Take, for example, Russia’s shipping industry, slowly emerging now after a decade of capital flight offshore and bankruptcy onshore. After months of investigations and personnel reorganization, officials in the Transport Ministry are beginning to get a grip on the managements of the leading shipping companies, in order to point them in a direction that would benefit more than their own pockets. Naturally, the pockets are resisting.

“Integration of businesses is one of the main factors that will enable Russian companies to be competitive,” Transport Minister Sergei Frank told a session of maritime officials in Moscow three weeks ago. “Even the largest Russian transportation companies are not among the world’s top companies,” he added, referring to Sovcomflot and Novoship shipping companies.

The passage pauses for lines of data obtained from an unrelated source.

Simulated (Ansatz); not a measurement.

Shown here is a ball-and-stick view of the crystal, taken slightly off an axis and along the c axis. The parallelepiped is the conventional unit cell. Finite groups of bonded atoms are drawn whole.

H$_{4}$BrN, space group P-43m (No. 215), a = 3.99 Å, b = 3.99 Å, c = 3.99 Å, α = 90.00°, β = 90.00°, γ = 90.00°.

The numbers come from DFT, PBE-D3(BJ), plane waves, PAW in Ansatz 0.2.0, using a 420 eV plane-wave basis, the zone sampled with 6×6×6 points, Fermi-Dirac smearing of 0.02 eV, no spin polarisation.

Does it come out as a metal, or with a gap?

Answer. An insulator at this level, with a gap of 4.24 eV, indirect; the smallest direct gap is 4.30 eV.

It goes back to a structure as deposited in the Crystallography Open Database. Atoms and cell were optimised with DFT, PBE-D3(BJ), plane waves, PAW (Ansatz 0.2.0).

“This cannot leave us indifferent because of the integration of the Russian economy into the world market and the preparation of Russia to join the WTO,” he added. Those who won’t take this into account will be subordinated to the role of apprentices in the market.”

A high-ranking Russian maritime official explained that Frank’s statement was not accidental. “It will take some time before the plan for consolidation of Russian shipping companies materializes, but it is realistic to expect some greater cooperation between Novoship and Sovcomflot, since these companies are not competitors in the dry-cargoes sector. Novoship doesn’t have dry-cargo carriers, and there will be enough work for tankers of both companies after the launch of the Caspian oil terminal at Novorossiisk,” he explained.

Sovcomflot and Novoship operate the largest shipping fleets, albeit under foreign flags. They are the largest Russian investors and if their fleets were to be consolidated, they would have one of the largest tanker operations in the world, with more than 150 vessels and more than 6 million deadweight tons.

“Consolidation of business is necessary not for the Transport Ministry, but for the companies themselves,” Frank added. “Such consolidation may take place not only in the form of corporate merger, but also in the form of market alliances and pools between the companies.”

Novoship refused to respond to Frank’s remarks at the time. However, on Tuesday this week, Tagir Izmaylov, Novoship’s chief executive officer, issued a press release claiming Novoship has no plan for a merger with Sovcomflot. “The state controls 100 percent of the shares of Sovcomflot and slightly more than 67 percent of the shares of Novoship,” Izmaylov said. The structure of the fleet of the two companies is significantly different, and we compete on some markets and do not compete on others.”

He claimed that a government-approved strategy for Novoship is “based on the premise that Novoship will remain an independent joint-stock company, given the financial obligations that Novoship has towards foreign banks.” He denied that Novoship is “involved in any discussions concerning possible merger with other companies.”

Valery Paliy, Izmaylov’s assistant, said the company won’t comment on Frank’s statement, but conceded that “various forms for cooperation may be considered, probably a pool with Sovcomflot.”

According to the official, Novoship currently owes more than $500 million to foreign banks for its new fleet. That’s not a Gazprom level of foreign debt, but it’s not small potatoes either. It is close to the loan levels of much better known, and cash-rich, Russian companies such as Russian Aluminum and Sibneft.

A few weeks ago, government sources said the Transport Ministry was behind the purchase of a 10 percent foreign-owned stake in Novoship. That deal, incidentally, ended another Boris Jordan foray into the Russian heartland, as the seller was his Sputnik Fund.

Earlier, the Ministry arranged the dismissal of Novoship’s chief executive Leonid Loza, after he had tried to place company’s shares in the hands of offshore companies close to him. Izmaylov, a maritime administrator in the Ministry, was named to replace Loza.

I’ve been told that the clean-up of Novoship and the buyback of the Sputnik shares are part of a comprehensive scheme to reorganize fleet management, bringing capital back onshore and ensuring that the boom of the oil business will do more than trickle through to shipping, ports, shipbuilders and their suppliers in the metal and machine industries. The next step is to bang heads together at Novoship and Sovcomflot.

However, Sovcomflot chief executive Dmitry Skarga said earlier this month that his company is not interested in acquisition of shares of Novoship.

Industry sources disclose that the state has not yet decided whether Sovcomflot or another Russian company would take over the 10 percent bloc of Novoship shares. Right now, what everyone knows, but is reluctant to admit, is that there is a struggle between the fleet managements and the Transport Ministry to stave off new controls and new rules of the game.